National identity can become an ethnic group - at least according to my reading of the ethnicity definition used by Stats NZ (See bottom). Sure, it makes things a little confusing, but in a well designed questionaire one should be able to select multiple identities as most people do have multiple ethnic or other identities.
That is certainly a fair point. Still, despite all the definition and invention of 'New Zealand' identity and/or ethnicity going on in this thread, it does still look, walk, smell, swim and quack like good ol' postcolonial Pakeha to me.
Mmmmm! back to the original blog which was about
the word Asians being non specific as far as race or ethnicity is concerned.I couldn't agree more, and the same applies to European.
I'm afraid that is not what the original blog was about John. 'Asian' may not be specific as an ethnic group, but it is broadly *accurate* as a pan-ethnic category that ultimately relates back to ethnicity. Several comments on this thread (and numerous less coherent and/or civilised emails to myself) are functioning under the mistaken impression that I object to the use of the 'Asian' category by Statistics NZ or the media, and that therefore I'm on common ground with 'Europeans' who don't want to be classified as 'Europeans'. This is not the case - I'm pleased and proud to be counted as an 'Asian' in the Census - just constantly aware that many non-'Asians' using the term use it incorrectly and for questionable and misleading purposes. So no, if you're a Pakeha who wrote in 'New Zealander' rather than Pakeha or just ticking 'European', I'm afraid you cannot count on my words to support you.
my current Passport simply states that I am a New Zealand Citizen. ergo I am a New Zealander. Q.E.D
What a coincidence, so am I! But the Census does not ask you to fill in your citizenship in the ethnicity question. It's quite heartwarming to see all the Pakeha here on this thread describing and affirming their national identity, but national identity is not actually ethnicity, and Pakeha ethnicity is not 'New Zealand' national identity. What does the reluctance to draw this distinction say? I mean, for you liberal Pakeha Public Address types, your specifically Pakeha ethnic traits (ie inherited from Europe and modified for New Zealand, such as speaking *English* as your mother tongue, having *Christmas*, dressing your schoolgirls in *tartan*, eating with *knives and forks*, promoting Humeian *empiricism* and various forms of *positivism*) are probably far less important to your sense of personal identity than your national identity as a New Zealander (apparently based on the psychology of landscape? Okay, we'll take it for argument's sake). Fine and dandy! No-one's telling you that your ethnicity has to be more important than your national identity, and no-one's forcing you to choose one over the other simply by asking a Census question - we have plenty of other opportunities to state and affirm our national identity. So why pretend one *is* the other? That's actually rather unfair to the rest of us.

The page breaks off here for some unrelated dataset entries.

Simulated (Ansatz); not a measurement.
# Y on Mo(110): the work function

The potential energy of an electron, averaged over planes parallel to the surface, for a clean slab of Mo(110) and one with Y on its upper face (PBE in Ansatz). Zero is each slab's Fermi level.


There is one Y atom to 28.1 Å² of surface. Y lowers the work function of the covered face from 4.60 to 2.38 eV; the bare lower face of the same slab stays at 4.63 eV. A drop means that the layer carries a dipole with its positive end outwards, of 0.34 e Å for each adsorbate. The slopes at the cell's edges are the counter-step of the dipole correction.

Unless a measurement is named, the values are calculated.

Che: Why have you said that there isn't a 'name' for nationalism and national identity, as opposed to ethnicity? I don't understand. And haven't we been through this "kiwi" thing already? When Asians say it to each other, we are generally talking about Pakeha. Until the New Zealand white folk can agree that other people should just call them Pakeha, we can't use 'kiwi' amongst our minority communities to mean 'everyone'. Or we won't have a name for Pakeha. If you see what I mean.
"350,000 'Asians' aren't actually one ethnic group". Well, neither are "Europeans" or "white people". I don't get Mok's umbrage.
Probably because I was playing tetris Sir Mark, rather than giving or taking umbrage... plink!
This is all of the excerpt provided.